After April's massive catch up surge (following March's weather-driven dip), Housing Starts and Permits data was expected to slow (or contract) in April as higher rates, and even higher prices (amid demand and higher commodity costs) begin to stymie the unprecedented buying-panic in the housing market over the past year. However, the retracement was far larger with Starts plunging 9.5% MoM (against -2.0% MoM expected) after March's upwardly revised 19.8% rise and Permits rising just 0.3% MoM (half the expected 0.6% MoM rise) after March's revised lower 1.7% rise...
Is the housing boom over?
Housing Starts plunge was dominated by a 13.4% plunge in Single-family home starts (while Multi-family (Rental) was up 4.0%)...
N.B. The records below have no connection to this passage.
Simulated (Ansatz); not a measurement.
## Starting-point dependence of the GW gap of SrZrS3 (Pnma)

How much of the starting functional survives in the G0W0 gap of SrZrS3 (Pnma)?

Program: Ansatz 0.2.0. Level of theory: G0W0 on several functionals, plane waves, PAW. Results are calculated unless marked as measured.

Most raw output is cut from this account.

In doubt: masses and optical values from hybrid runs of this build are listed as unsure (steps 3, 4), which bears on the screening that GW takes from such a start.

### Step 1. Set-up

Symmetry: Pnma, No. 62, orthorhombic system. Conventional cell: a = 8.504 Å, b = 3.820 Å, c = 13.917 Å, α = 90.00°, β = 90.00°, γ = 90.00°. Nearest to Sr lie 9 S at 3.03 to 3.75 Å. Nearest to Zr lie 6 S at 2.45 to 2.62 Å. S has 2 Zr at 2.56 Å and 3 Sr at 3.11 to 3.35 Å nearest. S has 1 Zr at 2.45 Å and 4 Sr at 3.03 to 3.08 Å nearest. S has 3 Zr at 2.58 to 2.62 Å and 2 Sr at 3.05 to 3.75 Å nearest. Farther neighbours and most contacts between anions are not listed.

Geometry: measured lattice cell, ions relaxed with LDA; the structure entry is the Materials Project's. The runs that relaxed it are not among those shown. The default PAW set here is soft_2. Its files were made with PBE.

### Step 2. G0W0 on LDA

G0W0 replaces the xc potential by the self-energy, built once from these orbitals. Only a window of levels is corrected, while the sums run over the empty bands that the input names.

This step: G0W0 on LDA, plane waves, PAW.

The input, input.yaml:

Housing Permits saw the opposite pattern to Starts with Single Family down 3.8% and Multi-family (Rental) up 11.1%
The Midwest saw Starts crash 34.8% (and the South dropped 11.5%) while The West (+9.0%) and Northeast (+6.2%) both rose.
The Widwest also led the weakness in Permits, dropping 9.9%, along with The West (-4.1%) while The South (+3.9%) and Northeast (+8.4%) both saw increased activity.
Finally, as we noted yesterday, the vast gap of incredulity between homebuilders' record high confidence and homebuyers' record low confidence remains a key harbinger of problems ahead (and/or perhaps a sign of the inexorably growing inequality gap created by The Fed)...
Get back to work escaping that box you're in Mr. Powell.